Efficiently Solve the Max-cut Problem via a Quantum Qubit Rotation Algorithm
This addresses the problem of efficiently solving combinatorial optimization problems like max-cut on near-term quantum computers, though it appears incremental as it builds on existing quantum optimization methods.
The authors tackled the tradeoff between expressibility and trainability in parameterized quantum circuits for combinatorial optimization by introducing the Quantum Qubit Rotation Algorithm (QQRA) for the max-cut problem, achieving solutions with probability close to 1 and comparing favorably against quantum and classical benchmarks.

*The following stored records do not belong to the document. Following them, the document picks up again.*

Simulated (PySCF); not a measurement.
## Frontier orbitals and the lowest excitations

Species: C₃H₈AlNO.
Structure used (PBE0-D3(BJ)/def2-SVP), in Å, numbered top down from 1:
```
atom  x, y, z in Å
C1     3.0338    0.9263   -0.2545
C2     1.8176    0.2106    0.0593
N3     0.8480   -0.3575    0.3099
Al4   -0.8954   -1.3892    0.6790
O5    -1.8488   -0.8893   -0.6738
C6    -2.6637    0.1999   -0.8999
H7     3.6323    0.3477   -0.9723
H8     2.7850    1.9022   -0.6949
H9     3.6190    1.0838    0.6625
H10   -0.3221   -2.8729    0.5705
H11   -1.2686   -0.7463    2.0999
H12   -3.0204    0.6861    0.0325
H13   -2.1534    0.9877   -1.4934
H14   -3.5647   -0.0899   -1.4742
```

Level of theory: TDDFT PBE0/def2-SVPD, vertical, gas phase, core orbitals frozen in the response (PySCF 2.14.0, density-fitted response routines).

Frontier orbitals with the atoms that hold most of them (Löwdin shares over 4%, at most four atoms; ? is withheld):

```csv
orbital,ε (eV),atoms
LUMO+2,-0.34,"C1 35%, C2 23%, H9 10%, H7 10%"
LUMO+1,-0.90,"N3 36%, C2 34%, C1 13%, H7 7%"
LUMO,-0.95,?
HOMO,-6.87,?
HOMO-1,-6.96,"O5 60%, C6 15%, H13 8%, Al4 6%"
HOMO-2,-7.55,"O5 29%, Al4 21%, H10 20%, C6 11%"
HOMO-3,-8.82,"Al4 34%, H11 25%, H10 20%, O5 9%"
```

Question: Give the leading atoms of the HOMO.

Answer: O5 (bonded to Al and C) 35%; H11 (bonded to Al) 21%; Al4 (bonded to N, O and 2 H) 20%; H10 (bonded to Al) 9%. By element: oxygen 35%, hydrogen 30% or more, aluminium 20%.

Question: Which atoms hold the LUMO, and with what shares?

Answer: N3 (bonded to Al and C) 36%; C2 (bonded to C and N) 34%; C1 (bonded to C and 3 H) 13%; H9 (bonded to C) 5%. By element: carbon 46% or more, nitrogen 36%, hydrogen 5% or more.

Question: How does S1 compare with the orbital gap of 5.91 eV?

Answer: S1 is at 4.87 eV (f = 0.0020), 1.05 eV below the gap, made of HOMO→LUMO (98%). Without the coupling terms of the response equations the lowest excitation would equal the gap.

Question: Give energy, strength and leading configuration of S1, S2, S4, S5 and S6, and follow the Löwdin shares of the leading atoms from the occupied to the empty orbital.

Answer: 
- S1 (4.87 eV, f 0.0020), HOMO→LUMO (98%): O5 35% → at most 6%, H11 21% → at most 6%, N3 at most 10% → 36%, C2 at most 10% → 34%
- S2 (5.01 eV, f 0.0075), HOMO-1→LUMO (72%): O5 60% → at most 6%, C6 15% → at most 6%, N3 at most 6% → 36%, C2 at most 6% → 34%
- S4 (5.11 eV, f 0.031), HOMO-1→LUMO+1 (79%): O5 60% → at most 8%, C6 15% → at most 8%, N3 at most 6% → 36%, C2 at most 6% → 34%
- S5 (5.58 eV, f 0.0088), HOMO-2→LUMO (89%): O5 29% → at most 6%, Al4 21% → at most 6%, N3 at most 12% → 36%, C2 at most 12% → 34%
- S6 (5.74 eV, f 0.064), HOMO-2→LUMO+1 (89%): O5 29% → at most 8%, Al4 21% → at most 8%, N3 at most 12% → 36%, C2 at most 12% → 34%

Optimizing parameterized quantum circuits promises efficient use of near-term quantum computers to achieve the potential quantum advantage. However, there is a notorious tradeoff between the expressibility and trainability of the parameter ansatz. We find that in combinatorial optimization problems, since the solutions are described by bit strings, one can trade the expressiveness of the ansatz for high trainability. To be specific, by focusing on the max-cut problem we introduce a simple yet efficient algorithm named Quantum Qubit Rotation Algorithm (QQRA). The quantum circuits are comprised with single-qubit rotation gates implementing on each qubit. The rotation angles of the gates can be trained free of barren plateaus. Thus, the approximate solution of the max-cut problem can be obtained with probability close to 1. To illustrate the effectiveness of QQRA, we compare it with the well known quantum approximate optimization algorithm and the classical Goemans-Williamson algorithm.